GoGo Board Stanford Fellowship

The goal of the GoGo Board Stanford Fellowship is to fund projects to help the improvement and dissemination of the GoGo platform. This fellowship is funded by a Google Faculty Award. Examples of projects that can be funded by a fellowship are:

New add-on boards/sensor/output devices for the GoGo Board

  • GPS, capacitive sensing, wifi, bluetooth, sensor multiplexing.
  • Low cost chemical sensors.
  • New output devices (easy to use servos, geared motors, etc.)

New software

  • Modules to connect the GoGo Board to other software, new programming environments.

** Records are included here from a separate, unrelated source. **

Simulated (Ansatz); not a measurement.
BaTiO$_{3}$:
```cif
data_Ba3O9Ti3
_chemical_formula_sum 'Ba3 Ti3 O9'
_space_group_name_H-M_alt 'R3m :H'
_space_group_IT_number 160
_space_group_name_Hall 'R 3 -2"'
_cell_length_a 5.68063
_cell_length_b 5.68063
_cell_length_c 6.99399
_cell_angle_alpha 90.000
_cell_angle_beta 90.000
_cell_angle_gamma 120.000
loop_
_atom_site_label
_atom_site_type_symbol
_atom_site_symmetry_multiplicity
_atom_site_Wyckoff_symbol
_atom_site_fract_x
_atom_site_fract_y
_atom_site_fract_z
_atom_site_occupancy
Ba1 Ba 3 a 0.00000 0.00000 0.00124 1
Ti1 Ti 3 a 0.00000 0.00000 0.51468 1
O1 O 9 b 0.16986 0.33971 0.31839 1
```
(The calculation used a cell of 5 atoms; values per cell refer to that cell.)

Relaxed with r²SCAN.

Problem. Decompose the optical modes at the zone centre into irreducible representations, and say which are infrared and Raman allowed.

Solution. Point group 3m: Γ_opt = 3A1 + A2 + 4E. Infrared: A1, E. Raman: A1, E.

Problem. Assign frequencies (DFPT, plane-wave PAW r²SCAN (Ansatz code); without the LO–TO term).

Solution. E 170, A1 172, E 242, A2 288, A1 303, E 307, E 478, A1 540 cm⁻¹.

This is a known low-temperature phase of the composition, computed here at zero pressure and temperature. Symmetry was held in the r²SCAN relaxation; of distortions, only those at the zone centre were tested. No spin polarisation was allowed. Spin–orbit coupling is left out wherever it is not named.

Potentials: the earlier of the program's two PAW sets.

  • Curricula for robotics, science, engineering, or interactive art.
  • After-school programs.


  • School kits ready to be used in classrooms or other learning environments.

Important information

  • Projects take typically three months to completion.
  • The fellowship offers a total of US$ 500.00 per project (not per month).
  • The funds will be sent to the awardees by check or international wire. Stanford will cover the wire fees but not any local fees charged by your banks to withdraw the funds.
  • Groups are welcome to apply.
  • Depending on funding availability and results of the work, the fellowships can be renewed once (for the same person/group).

How to apply

Send the following documentation to gogofellowship@gse.stanford.edu:

  1. A completed application form with your name, address, telephone, email, and website.
  2. Your current CV.
  3. If possible, a portfolio of previous work (or links to websites).
  4. Up to two pages describing the proposed work. 

Past Fellows



Nuttaphon Sonthikhun

Department of Computer Engineering, Chiang Mai University, Thailand

Summer 2010 Project: A new Python-based environment for the GoGo Board. This is the beginning of a new platform that will replace the existing GoGo Monitor software.


Pakawat Sangphetwattanakul

Department of Computer Engineering, Chiang Mai University, Thailand

Summer 2010 Project: Developed a HID USB firmware for the GoGo Board. HID allows the GoGo Board to be truly plug-and-play. No driver is needed and the computer can automatically discover the GoGo Board without requiring a COM port number.


Lionel Michel

Lionel Michel

Department of Interface Design, University of Applied Sciences Potsdam, Germany

Summer 2010 Project: Development of the Fritizing module for the GoGo Board

Gilson Domingues

Gilson Domingues

Department of Game Design and Digital Design, Anhembi Morumbi University, Brazil

Autumn 2010 Project: Development of the shield module for the GoGo Board


Lucas Tanure

Undergraduate student of Computer Science, State University Campinas, Brazil.

GoGo Shield: Development of the shield for Arduino be like GoGo Board.